Goblina and the Magic Ribbon is the name of an ongoing series that started in Fall, 2024. The work presented here is all a part of the same series in different iterations.
“Goblina and the Magic Ribbon: Sessions 0-4,” is the culmination of my experimentation within this series. The work is an installation made up of several ceramic vessels, chalices, mixed-media objects, and wine, all on top of a bed of sand reminiscent of a beach. Inspired by queer-theory, game design, and role-playing, the piece seeks to explore the relationship between reparative art and play, worldbuilding, and material culture. Reparative play and art ask us to reconsider our world and lives through these activities allowing us to move within these lived experiences as we imagine more hopeful futures.

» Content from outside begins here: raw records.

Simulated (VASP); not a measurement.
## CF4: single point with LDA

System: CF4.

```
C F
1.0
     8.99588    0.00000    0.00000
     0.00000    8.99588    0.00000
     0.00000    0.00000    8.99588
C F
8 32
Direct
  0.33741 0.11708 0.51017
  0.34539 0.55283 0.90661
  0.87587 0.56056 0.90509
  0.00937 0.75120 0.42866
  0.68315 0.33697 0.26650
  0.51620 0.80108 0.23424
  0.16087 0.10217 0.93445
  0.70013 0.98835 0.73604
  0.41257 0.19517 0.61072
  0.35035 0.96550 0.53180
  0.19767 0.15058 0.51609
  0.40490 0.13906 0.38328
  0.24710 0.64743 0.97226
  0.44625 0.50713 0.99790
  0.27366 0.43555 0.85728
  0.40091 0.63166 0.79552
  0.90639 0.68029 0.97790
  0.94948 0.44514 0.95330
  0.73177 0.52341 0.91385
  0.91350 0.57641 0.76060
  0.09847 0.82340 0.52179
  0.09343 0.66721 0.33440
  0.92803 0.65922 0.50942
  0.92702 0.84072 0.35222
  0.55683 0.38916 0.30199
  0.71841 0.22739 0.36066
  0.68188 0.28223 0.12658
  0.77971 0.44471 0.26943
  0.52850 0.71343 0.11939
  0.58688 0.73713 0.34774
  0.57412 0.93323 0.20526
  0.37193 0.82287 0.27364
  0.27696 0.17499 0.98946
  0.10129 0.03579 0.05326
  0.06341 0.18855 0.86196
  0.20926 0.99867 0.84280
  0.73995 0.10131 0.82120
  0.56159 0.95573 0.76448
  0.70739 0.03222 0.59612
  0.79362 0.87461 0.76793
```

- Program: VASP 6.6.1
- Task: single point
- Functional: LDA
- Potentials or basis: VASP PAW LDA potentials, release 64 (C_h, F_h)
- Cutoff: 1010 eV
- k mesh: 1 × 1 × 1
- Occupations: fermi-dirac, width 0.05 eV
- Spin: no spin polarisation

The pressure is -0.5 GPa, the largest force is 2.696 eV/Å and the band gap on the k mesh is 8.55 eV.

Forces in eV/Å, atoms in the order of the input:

Using Dungeons and Dragons 5e as source material, I’ve begun writing the campaign, “Goblina and the Magic Ribbon.” In this space, my cohorts and I explore Stamvathes, a transnormative world mainly inhabited by short, gender-queer goblins. As we move from fictional isle to fictional isle, we meet the locals of this plane and learn about what a transnormative world might value through socializing, problem-solving, adventuring, and experiencing a place where heteronormativity isn’t our reality. We then manifest these memories into the objects you see here: remnants of our currently-played sessions captured within these vessels, chalices, and mixed-media mementos.

Goblina and the Magic Ribbon: Sessions 0 – 4
5 x 5 x 5′
Glazed Stoneware, Mixed media, rope, wine, sand, textile
Made in collaboration with: Pageturn Penscratch (Hayley Glossop), Fig Figgy Fish (Maya Kamachi), Róisín (Emma Bradshaw), Moolia (Jesse McIver), Brisket (Shea O’Donnell), and Nekk Featherington (Fran Cavalletti)
The enmeshment of reparative play, artmaking, and material culture hold a special place for me: as a Greek trans woman, I have been enamored by the past and present artifacts of my culture, but frequently see how trans people are missing from Greek history and outright excluded by current Greek Orthodoxy. Ceramic’s rich history of storytelling makes it an exemplary conduit for this mythmaking. Using these objects, I channel the material culture of ancient Greece as I alter these vessels through form and surface, leaving the viewer with the impression of the familiar subverted through new narratives and augmentations. These odd, decorative vessels simultaneously remind of us our reality while maintaining an otherworldliness: elaborately lobed amphora covered in an unfamiliar oribe sits next to traditional Greek calyx decorated with out-of-place narratives finished in a strangely pink celadon. On either side, these objects are surrounded by peculiar chalices, marbled clay curios, and toy fish, manifesting the material culture I’ve developed with my friends as we leave behind traces of our adventures in Stamvathes through playful knick-knacks and marks in the sand. The viewer is confronted by this ephemeral narrative made material as we’ve reimagined and actualized a more optimistic world through reparative play and artmaking, further blurring the line between what is privileged as real and the ostensibly fictional.